Using multi-valued entities
When building custom derived models you may find yourself needing to use a multi-valued entity, i.e. an entity with multiple entries in the array. These fields should not be extracted as part of the event this run table because it would lead to duplicate rows, and so are only extracted as part of the custom model where you are either keeping the rows at that level or aggregating back up.
In this page we will just showcase the SQL required, including some of our specialist macros, to extract out these entities into a 1-row per value table, for you to then use in any specific model.
SQL to extract each value
- Snowflake
- BigQuery
- Databricks
- Redshift
To make use of a multi-valued entity in BigQuery, you can make use of the LATERAL FLATTEN
function.
SELECT
...
r.value:myField::varchar, -- field will be variant type so important to cast
...
FROM
{{ ref('snowplow_<package_name>_base_events_this_run') }} t,
LATERAL FLATTEN(input => t.contexts_my_entity_1) r
To make use of a multi-valued entity in BigQuery, you can make use of the unnest
function. Note that you will need to do this for each version of the context.
SELECT
...
my_ent.my_field AS my_field,
...
FROM
{{ ref('snowplow_<package_name>_base_events_this_run') }}
LEFT JOIN
unnest(contexts_my_entity_1_0_0) AS my_ent -- left join to avoid discarding events without values in this entity
To make use of a multi-valued entity in BigQuery, you can make use of the LATERAL VIEW EXPLODE
function.
SELECT
...
my_ent.my_field,
...
FROM
{{ ref('snowplow_<package_name>_base_events_this_run') }}
LATERAL VIEW EXPLODE(contexts_my_entity_1) AS my_ent
As the fields in Redshift are part of a different table, we need to join that table onto the events this run model. We do this in 3 steps:
- Get the limits for the current run to reduce the scan on the entity table
- Use a CTE and macro to get the records from the entity table, adding fields needed to deduplicate
- Join this onto events this run, using a specific set of conditions to manage duplicates but keep genuine same-valued records.
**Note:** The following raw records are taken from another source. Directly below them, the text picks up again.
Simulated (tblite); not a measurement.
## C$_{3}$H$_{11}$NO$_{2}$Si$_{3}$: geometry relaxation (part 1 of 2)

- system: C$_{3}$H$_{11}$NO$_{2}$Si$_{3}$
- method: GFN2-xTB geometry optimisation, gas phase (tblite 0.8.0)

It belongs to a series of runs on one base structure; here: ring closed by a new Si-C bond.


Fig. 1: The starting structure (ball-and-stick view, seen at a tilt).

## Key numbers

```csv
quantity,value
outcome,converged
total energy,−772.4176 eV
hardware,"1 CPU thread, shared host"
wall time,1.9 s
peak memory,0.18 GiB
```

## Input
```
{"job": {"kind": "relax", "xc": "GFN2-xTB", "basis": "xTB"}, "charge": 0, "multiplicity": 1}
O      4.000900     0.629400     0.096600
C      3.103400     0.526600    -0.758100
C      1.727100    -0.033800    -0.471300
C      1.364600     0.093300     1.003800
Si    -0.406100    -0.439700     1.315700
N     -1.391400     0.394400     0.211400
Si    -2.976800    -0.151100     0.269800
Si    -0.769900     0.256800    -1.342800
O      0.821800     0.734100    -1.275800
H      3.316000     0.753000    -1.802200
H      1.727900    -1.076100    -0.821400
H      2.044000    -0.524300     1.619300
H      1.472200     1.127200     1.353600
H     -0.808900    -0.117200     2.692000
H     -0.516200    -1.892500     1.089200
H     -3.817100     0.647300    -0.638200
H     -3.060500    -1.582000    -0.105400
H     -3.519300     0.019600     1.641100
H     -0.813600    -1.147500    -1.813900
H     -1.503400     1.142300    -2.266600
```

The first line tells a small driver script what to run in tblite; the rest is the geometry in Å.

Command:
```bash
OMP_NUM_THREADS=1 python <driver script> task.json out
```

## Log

We use the snowplow_utils.get_sde_or_context
macro, which takes 5 arguments:
schema
: The schema in your warehouse that the table is inidentifier
: The table name for the entitylower_limit
: The lower limit of the event time to scanupper_limit
: The upper limit of the event time to scanprefix
: The prefix to apply to all column namessingle_entity
: If it is a single-valued entity
In this case, we want to make sure to set single_entity
to false as we are explicitly using a multi-valued entity.
{# Get the limits for the run to reduce the scan on the entity table#}
{%- set lower_limit, upper_limit = snowplow_utils.return_limits_from_model(ref('snowplow_<package_name>_base_sessions_this_run'),
'start_tstamp',
'end_tstamp') %}
{# Use the macro as part of a CTE which will select the relevant data, prefix the columns, and add the de-dupe fields #}
with {{ snowplow_utils.get_sde_or_context(var('snowplow__atomic_schema', 'atomic'), 'contexts_my_entity_1', lower_limit, upper_limit, 'my_ent', single_entity = false) }},
select
a.*,
b.my_ent_my_field
from {{ ref('snowplow_<package_name>_base_events_this_run') }} a
left join contexts_my_entity_1 b on
a.event_id = b.yauaa__id -- match the event id between the tables, note the dobule underscore
and a.collector_tstamp = b.yauaa__tstamp -- match the collector timestamp between the tables, note the double underscore
and mod(b.yauaa__index, a.event_id_dedupe_count) = 0 -- ensure one version of each potentially duplicated entity in context
This table can then be used to do any further analysis required, either in the same model or for use in another model.